How you approach and invite people to your iterate workshop is super important. For some stakeholders, it may be the first time they're seeing your solution.
Consider creating showcases of your solution or trailers that summarise the problem, process, and solution. It helps bring it to life for people who need clarity on what you've done and why.
Reach out to some of the people you spoke to in discovery. By now, they should have had time to interact with your solution and will have great feedback and insights about how the solution has solved the problem for them.
Check the measures you set up at the beginning of the project and collect quantitative data. You need to be able to prove your solution is working and validate this against what your audience is saying about it.
Play this insight back to stakeholders during the iterate workshop. If the solution isn't working as intended, you can consider how you'll communicate this to the group and the potential reasons why.
A good iterate workshop will show off the solution, get stuck into the impact measures and data, and gather any further input you need for any subsequent stages.

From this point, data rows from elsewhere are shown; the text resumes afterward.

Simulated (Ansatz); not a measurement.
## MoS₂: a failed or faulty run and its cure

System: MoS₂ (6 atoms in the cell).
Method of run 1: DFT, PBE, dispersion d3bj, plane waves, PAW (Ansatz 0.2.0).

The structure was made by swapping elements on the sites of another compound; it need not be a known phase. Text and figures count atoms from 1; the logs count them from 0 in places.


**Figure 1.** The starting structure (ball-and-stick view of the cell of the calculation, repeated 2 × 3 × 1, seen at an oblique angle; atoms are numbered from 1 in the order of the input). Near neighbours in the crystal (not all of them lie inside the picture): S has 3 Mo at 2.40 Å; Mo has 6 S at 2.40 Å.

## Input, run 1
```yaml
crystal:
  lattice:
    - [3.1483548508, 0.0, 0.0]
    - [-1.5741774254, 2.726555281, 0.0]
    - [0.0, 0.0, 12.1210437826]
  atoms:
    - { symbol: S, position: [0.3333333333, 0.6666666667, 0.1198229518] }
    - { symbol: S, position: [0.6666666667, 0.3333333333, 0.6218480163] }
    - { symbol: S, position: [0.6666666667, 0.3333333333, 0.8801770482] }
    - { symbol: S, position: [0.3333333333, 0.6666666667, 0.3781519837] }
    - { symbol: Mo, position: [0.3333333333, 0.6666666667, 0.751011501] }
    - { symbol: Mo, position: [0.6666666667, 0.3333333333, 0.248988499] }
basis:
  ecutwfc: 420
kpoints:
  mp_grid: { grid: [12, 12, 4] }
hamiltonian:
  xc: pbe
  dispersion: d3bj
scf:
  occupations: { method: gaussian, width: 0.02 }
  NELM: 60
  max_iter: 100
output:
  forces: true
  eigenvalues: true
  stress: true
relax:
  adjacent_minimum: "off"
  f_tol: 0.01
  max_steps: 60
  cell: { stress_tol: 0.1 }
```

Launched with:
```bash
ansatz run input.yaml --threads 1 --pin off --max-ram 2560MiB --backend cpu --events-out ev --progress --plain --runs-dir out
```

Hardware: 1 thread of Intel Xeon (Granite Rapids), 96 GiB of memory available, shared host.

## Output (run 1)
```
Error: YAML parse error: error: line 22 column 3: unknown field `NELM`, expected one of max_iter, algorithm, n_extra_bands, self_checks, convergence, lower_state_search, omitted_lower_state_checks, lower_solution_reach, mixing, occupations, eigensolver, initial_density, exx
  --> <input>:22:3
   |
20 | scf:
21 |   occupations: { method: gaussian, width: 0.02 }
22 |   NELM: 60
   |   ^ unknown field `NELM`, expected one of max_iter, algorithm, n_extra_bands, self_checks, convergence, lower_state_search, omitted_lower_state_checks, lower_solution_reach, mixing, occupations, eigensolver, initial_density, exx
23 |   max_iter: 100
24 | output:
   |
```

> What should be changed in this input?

End with some recommendations for where to go next. Did you achieve what you set out to accomplish? What actions are left, and who will take them? What could you do to make the solution even better in the future?
You may have to fight to get the time to run an iterate workshop, as once a solution is live, the business will want to move on to the next exciting thing.
If you position these as showcases with a chance to show off some killer business impacts you've had, then you may get a higher attendance rate with more senior stakeholder groups. If your solution has worked, you'll have plenty of people wanting to claim they're part of it, so use this to your advantage!